DHCP Failover Complexity?

Tue May 19 08:13:19 UTC 2009

Greetings!

As we've been testing dhcpd failover in various scenarios, we've found
it to be very reliable (thanks!).  However after deploying to  few
sites, we have discovered a couple of distinct failure modes
(considering server A and server B):

*  Server A or server B goes down for an extended period of time.  The
remaining server is left in 'communications-interrupted'.  If the
technician forgets to put the remaining server in partner-down, then
the site experiences an outage, because eventually the server hands
out all its leases.

Of course, if the technician puts the system in partner_down, this is
written in the leases file, and the state is persisted across bounces
of the server.  Therefore, said technician must also remember to take
the system -out- of partner_down, or else:

* After a power event or something affecting the physical servers,
server A is in recover_wait, server B in partner_down.  The server
wants to wait MCLT before giving out addresses.  This means the
technician engaged to recover the dhcp environment must manually place
the remaining server in recover_done to get things moving along.
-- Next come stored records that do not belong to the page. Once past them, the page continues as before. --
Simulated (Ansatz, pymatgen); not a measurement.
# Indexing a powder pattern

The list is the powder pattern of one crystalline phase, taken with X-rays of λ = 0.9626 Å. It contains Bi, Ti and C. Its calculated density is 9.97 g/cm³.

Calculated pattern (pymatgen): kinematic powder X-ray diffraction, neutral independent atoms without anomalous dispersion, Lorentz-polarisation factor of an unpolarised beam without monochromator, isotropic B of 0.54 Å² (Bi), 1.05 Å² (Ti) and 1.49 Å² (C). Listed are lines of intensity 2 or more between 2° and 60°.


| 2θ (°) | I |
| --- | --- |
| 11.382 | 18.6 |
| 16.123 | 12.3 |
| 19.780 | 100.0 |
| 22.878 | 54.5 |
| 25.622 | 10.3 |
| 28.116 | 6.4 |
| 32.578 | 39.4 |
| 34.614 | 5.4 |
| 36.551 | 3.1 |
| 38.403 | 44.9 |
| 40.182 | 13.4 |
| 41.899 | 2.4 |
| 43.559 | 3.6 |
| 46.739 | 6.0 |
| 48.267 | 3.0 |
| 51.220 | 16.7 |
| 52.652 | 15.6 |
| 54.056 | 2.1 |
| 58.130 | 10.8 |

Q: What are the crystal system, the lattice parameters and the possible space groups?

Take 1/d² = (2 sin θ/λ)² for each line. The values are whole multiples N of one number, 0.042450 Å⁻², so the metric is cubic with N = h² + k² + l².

Failover seems to solve a lot of problems, but it introduces
complexities that can be difficult to troubleshoot for technicians who
are not intimately familiar with the guts of the daemon.  :-)  So,
what other edge cases are there out there that we have not found yet?

On another note, I'm tinkering with a script which might help automate
some of the recovery actions, and reduce the human error risk.  I want
to run this bit of logic by you guys and see what you think:

<snip>
# If we are in communications-interrupted for longer than the number
of seconds we decide, then automatically switch to partner-down
# If we're in recover, but the partner thinks we're down, then let's
move on to recover-done
if ( $local_status eq 3 and $local_time_in_current_state >=
$max_comms_inter_time ) {
        print "INFO: we are in communications interrupted and have
been for $local_time_in_current_state seconds.  Switching to
partner_down automatically.\n";
        print "executing $partner_down_script.\n";
        my $out = `$partner_down_script`;
        exit 0;
} elsif ( $local_status eq 6 and $peer_status eq 4 and
$local_time_in_current_state >= $max_recover_time and $peer_status) {
        print "INFO: we are in recover, peer is in partner_down, and
have been in this state for $local_time_in_current_state seconds.
Switching to recover_done automatically.\n";
        print "executing $recover_done_script.\n";
        my $out = `$recover_done_script`;
        exit 0;
}
...
</snip>

Is this a bad idea?  If so, why?  What other conditions should I be looking for?

Thanks in advance!

--
Matt